Continue to identify and develop new products and high-growth markets. We increased our number of brokerage personnel by 105 employees to 1,037 employees at December 31, 2007 from 932 employees at December 31, 2006. Many of these recent hires are for the less commoditized, newer high-growth markets in which we specialize or cover markets that are complementary to those markets. It is often our practice to establish new brokerage desks through the strategic redeployment of experienced brokers from established brokerage desks and through the selective hiring of new brokers or trainees. Individual brokerage desks are separately tracked and monitored in an effort to drive performance. We will continue to focus on identifying high growth markets where liquidity is more valuable, thereby yielding early-mover opportunities. We also intend to continue to expand our presence globally in markets where we believe there are opportunities to increase our revenues. As part of this effort, we commenced operations in Seoul, Cape Town and Calgary in 2007 and expect to begin operations in Israel, Ireland and Dubai in 2008.

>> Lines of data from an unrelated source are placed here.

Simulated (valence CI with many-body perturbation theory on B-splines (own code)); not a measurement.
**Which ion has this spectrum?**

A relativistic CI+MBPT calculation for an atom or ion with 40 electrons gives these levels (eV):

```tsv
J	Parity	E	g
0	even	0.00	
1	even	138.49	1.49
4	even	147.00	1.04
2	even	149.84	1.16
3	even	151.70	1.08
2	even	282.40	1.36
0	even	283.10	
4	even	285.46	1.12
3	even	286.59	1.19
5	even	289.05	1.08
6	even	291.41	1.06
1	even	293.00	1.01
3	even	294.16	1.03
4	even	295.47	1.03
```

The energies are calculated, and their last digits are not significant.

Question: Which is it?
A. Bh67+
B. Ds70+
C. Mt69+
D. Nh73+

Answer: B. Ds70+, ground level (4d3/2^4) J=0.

Continue to pursue new customers and diverse revenue opportunities. We offer our products and services in a diverse range of financial markets and geographic regions and to hundreds of institutional customers. We believe this diversity will likely lessen the impact to us of a downturn in any particular market or geographic region. We will look to expand our customer base as an increasing number of sophisticated market participants, such as large hedge funds, look to participate in wholesale markets for the execution of derivative transactions. We also intend to continue managing our business with the goal of maintaining the diversity of our revenues. On a geographic basis, approximately 48% of our total revenues for the year ended December 31, 2007 were generated by our European operations, 42% was generated by our North American operations and 10% was generated by our operations in the Asia-Pacific region. Additionally, for the year ended December 31, 2007, no one customer accounted for more than approximately 6% of our total revenues from all products, services and regions, and our largest brokerage desk accounted for approximately 7% of total revenues.

Strategically expand our operations through business acquisitions. Historically, the inter-dealer brokerage industry was fragmented and concentrated mainly on specific country or regional specific marketplaces and discrete product sets, such as foreign exchange or energy products. Over time, however, the industry has experienced increasing consolidation as larger inter-dealer brokers have sought to enhance their global brokerage services and offset client commission pressure in maturing product categories by acquiring smaller competitors that specialized in specific product markets. In addition, some inter-dealer brokers have acquired technology focused companies which enhance brokerage execution and pre- and post- trade analysis and processing. We plan to continue to selectively seek opportunities to expand our use of technology and grow our business in new or existing product areas through the acquisition of complementary businesses.

In 2007, we acquired Century Chartering (UK) Limited, a small dry physical freight broker, and purchased a 33% interest in Brains Inc. Limited ("Brains"), a niche credit broker. We have an option to buy the remaining shares of Brains over a five year period. We also acquired a 9.25% percent stake in A.C.M. Shipping Limited, a London-based ship broker with which we have a joint venture in brokering wet freight derivatives. These three investments complemented our existing businesses and strengthened our positions in specific markets.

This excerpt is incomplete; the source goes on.